Disclosure: I may sound incredibly patronizing and even mean in my response, please note that it is not my intention. I will show you how to fix the issue, but let me first add some comments about the code above along with some suggestions:

1. The structure of your HTML is not good: a form shouldn't be wrapping each tr, you should consider using div instead of a table, or a "table inside a form inside a cell" (the code looks as ugly as it sounds). You can read more about a similar case here: Create a HTML table where each TR is a FORM

2. Your SQL statement is subject to SQL injection. This is bad. Really, really bad. As I mentioned in the comments, consider changing to MySQLi or PDO and using parameterized queries. You can read more about it here: How can I prevent SQL injection in PHP?

3. Your HTML code is not clean. In general, your page will work because the browser will help, but trust me, that is bad programming: you'll eventually change the code, forget about it, and it will be a mess. From what I see:

   • There are multiple elements with the same ID (all the forms created by the loop).
   • There is incomplete inline CSS (background-color:).
   • Quotes are missing in many places.
   • There are a couple of closing </div> without an opening <div> (this could be OK if the opening div comes from header.php; but even if that was the case, the code would be difficult to maintain)

Finally, the solution. I hope you didn't skip all the text above and jump directly here, because it will really help you not only now but in the future.

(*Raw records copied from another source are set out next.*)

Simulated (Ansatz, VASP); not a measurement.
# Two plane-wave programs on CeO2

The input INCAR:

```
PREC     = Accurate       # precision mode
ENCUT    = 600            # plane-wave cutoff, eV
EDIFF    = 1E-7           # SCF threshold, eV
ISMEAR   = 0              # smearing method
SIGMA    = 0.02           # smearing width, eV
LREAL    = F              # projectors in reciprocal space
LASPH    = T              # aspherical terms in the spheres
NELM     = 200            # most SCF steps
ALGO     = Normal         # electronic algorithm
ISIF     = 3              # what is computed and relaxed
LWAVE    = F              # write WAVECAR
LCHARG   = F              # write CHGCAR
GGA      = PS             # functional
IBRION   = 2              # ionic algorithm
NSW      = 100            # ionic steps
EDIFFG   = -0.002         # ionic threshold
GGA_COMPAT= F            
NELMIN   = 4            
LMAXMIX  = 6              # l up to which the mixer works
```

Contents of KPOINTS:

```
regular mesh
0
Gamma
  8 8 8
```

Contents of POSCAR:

Change these two things and your code will work (both in js1.js):

1. Wrap the function in a $(document).ready so it is executed when the page finishes loading.
2. Change the data from $("form").serialize() to $(this).serialize(), this way you will be sending only the information from the form with the button that you clicked on (instead of all the forms).

The final code for js1.js would look like this:

$(document).ready(function () {

    $('form').on('submit', function (e) {

        e.preventDefault();
        $.ajax({
            type: 'post',
            url: 'update4.php',
            data: $(this).serialize(),
            success: function () {
                alert('form was submitted');
            }
        });

    });
});